By USA Today

Russia said Friday it would consider giving financial aid to Greece as the cash-strapped nation runs out of time to resolve its long-running debt crisis and avert an exit from the eurozone.

“We will support any solution on regulating the Greek debt crisis that is suggested by Greece and our European partners,” Russian Deputy Prime Minister Arkady Dvorkovich said, according to the state-run TASS news agency. “The most important things for us are investment projects and trade with Greece. If financial support is required, we will consider this question.”

Russian President Vladimir Putin‘s office also said Friday that Russia would consider giving loans to Greece, adding such aid should be considered par for the course for countries that are partners. Putin’s office stressed Greece has not yet formally asked for any financial assistance from Moscow.

The development came as Greek Prime Minister Alexis Tsipras met Friday with Putin in St. Petersburg, where the Russian leader was hosting an annual investment forum. However, Russian financial aid for Greece was not discussed between the two, Putin’s spokesman said later Friday.

Speaking earlier at the St. Petersburg International Economic Forum, Tsipras said that Russia’s role in the world was expanding and that Europe was misguided to think of itself as being at the center of the world.

“The world is different from what it used to be in the past,” Tsipras said. “We, in Europe, have for long had an illusion that we are the hub of the universe in the literal sense; we considered ourselves to be the world center and continued to see and count exclusively on our nearest immediate entourage.”

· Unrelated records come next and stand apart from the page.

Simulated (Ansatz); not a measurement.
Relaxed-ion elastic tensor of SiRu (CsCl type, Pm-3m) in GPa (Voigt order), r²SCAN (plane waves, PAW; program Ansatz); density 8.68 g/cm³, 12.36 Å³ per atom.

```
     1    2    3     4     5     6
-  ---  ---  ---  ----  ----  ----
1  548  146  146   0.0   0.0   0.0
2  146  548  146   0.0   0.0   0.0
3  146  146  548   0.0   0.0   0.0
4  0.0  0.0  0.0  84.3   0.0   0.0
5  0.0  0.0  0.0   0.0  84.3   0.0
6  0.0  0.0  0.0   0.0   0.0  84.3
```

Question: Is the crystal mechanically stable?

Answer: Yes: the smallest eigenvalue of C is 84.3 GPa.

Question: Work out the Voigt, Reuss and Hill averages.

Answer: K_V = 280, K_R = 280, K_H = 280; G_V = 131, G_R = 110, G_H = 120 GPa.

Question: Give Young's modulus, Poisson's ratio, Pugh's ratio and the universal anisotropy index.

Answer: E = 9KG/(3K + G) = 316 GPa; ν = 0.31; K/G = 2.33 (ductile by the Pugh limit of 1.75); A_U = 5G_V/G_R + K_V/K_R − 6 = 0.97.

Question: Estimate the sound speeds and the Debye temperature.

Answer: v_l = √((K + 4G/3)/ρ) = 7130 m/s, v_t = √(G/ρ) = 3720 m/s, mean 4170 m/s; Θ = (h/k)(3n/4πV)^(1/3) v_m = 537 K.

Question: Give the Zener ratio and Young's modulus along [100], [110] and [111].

As the two leaders met, Greece and Russia announced a deal to build a gas pipeline that would enable Russian gas to reach Europe via Turkey. The project, worth hundreds of millions of dollars, is scheduled to be completed in 2019.

The comments from Tsipras, and the last-minute offer of aid from Russia — itself at loggerheads with Europe over its actions in Ukraine — arrived as Athens and its international creditors (the International Monetary Fund and eurozone) have tried, and failed, for months to hammer out a deal over resolving the country’s large loan repayments.

Over the last five years, Greece has borrowed about $280 billion in emergency loans from the IMF and eurozone governments, but that bailout expires June 30, when Greece is also due to make a $1.7 billion repayment to the IMF.

Tsipras has consistently insisted his country — all but economically ruined from previous debt commitments in place since the financial crisis — can’t and won’t pay without a new, more equitable deal.

Still, Yannis Koutsomitis, a eurozone analyst and commentator on the Greek debt crisis, said it was unlikely Russia would be willing to upset the IMF and provide Greece with loans without Greece immediately turning around paying its creditors.

“On the other hand, one can never be certain about Putin,” he said.

On Monday, European leaders will hold an emergency summit in Brussels aimed at resolving an impasse that many experts believe could see Greece default on its loans and set in motion a messy exit from the single currency bloc.

Concerned that the breakdown in talks could lead to full-blown bank runs in Greece, the European Central Bank agreed Friday to extend, by an unspecified amount, an emergency liquidity facility for Greece’s troubled banks.

Bank withdrawals have accelerated this week in Greece over concerns the negotiations may ultimately fail.

“The game of chicken needs to end, and so does the blame game. Because this is not a game and there is no time for any games,” European Council President Donald Tusk, who proposed Monday’s emergency summit, said in emailed comments.